If At First You Don’t Succeed…

Joe Doakes from Como Park emails:

Not enough houses. We need to build more. And people can’t afford them because they have too much student loan debt from worthless college degrees. We need to subsidize mortgages again, just like before the last real estate crash.
The answer to social engineering failures is never to stop social engineering. The failures only prove that the agenda was not implemented sufficiently. This time, it will be different.
Wondering if the Narrative may be flawed doesn’t make you intelligent, it makes you a hater. Why is that?
Joe doakes

The problem with Narratives is, eventually you have to prop ’em up with bread and circuses.

5 thoughts on “If At First You Don’t Succeed…

  1. Brings to mind living right across the street from “affordable housing” that cost more than I’d just paid for my home, and learning that in 2001, the city of Oakland CA thought that $350k/unit qualified as “affordable”. My thought was you could flat out buy homes in Iowa for three families for the cost they were spending on one. It is as if cities need to remember that “affordable housing” used to mean tarpaper shacks and 300 square foot tenements. Not that we ought to push the poor back into THOSE, but it does seem that there ought to be some happy medium between a tenement or tarpaper shack and the 2000 square foot homes they now deem “affordable.” Maybe….just maybe….we set it somewhere around the 1000 square feet with single car garage for a family? Maybe if we loosened zoning requirements, we’d get some of that?

  2. BB:

    Bite your tongue. Everyone knows that single family homes are destroying the planet due to inefficient use of resources, energy, and infrastructure. We need to build multi-story multi-use buildings with the ground level populated by socially acceptable businesses, and the upper 4-6 levels being “affordable” housing. Of course, having 6-12 living spaces piled on top of the equivalent of a single-family dwelling acreage means far more bang for the buck for government in terms of property taxes collected.

  3. Will do. In a world where people need cars to get around, we obviously need to build tall buildings surrounded by parking lots, or worse yet, tall buildings not surrounded by parking lots. Got it.

  4. Of course! We need to follow the visionaries of St Paul who decided that putting in a 15K seat soccer stadium with less than 300 parking spaces available is a good thing.

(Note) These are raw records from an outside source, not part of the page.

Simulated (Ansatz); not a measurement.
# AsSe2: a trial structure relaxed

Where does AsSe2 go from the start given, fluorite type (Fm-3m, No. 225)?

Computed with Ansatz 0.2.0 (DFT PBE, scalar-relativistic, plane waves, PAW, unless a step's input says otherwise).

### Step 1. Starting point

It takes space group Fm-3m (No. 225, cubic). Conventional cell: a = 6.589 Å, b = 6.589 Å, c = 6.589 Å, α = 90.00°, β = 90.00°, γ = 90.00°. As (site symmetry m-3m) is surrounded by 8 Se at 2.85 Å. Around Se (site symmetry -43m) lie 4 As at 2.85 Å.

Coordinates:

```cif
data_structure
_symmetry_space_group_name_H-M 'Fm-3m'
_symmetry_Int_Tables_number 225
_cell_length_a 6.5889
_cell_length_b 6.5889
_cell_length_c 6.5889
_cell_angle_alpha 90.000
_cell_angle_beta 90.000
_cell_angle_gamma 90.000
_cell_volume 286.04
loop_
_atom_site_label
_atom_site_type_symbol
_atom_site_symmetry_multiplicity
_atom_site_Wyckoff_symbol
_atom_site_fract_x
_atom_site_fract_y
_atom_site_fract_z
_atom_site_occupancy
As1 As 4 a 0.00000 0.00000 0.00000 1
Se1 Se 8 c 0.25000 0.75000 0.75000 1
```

    I truly hope that the people who live around the stadium and voted for the current St Paul city council enjoy the resulting traffic snarls and residential streets clogged with parked cars. Further irony would be if SPCC enacts codes that forbid people from renting out their yards for parking like they tried to do with the state fair. I would laugh heartily if that happens.

    I live 2 blocks from a suburban park that hosts high school cross country running meets in the fall. It’s no fun when there’s a meet because every available foot of curb space is taken up, and our streets are BARELY wide enough for two cars to pass each other with cars parked on both sides. I don’t know if 2 F-250s could pass each other with cars parked on both sides.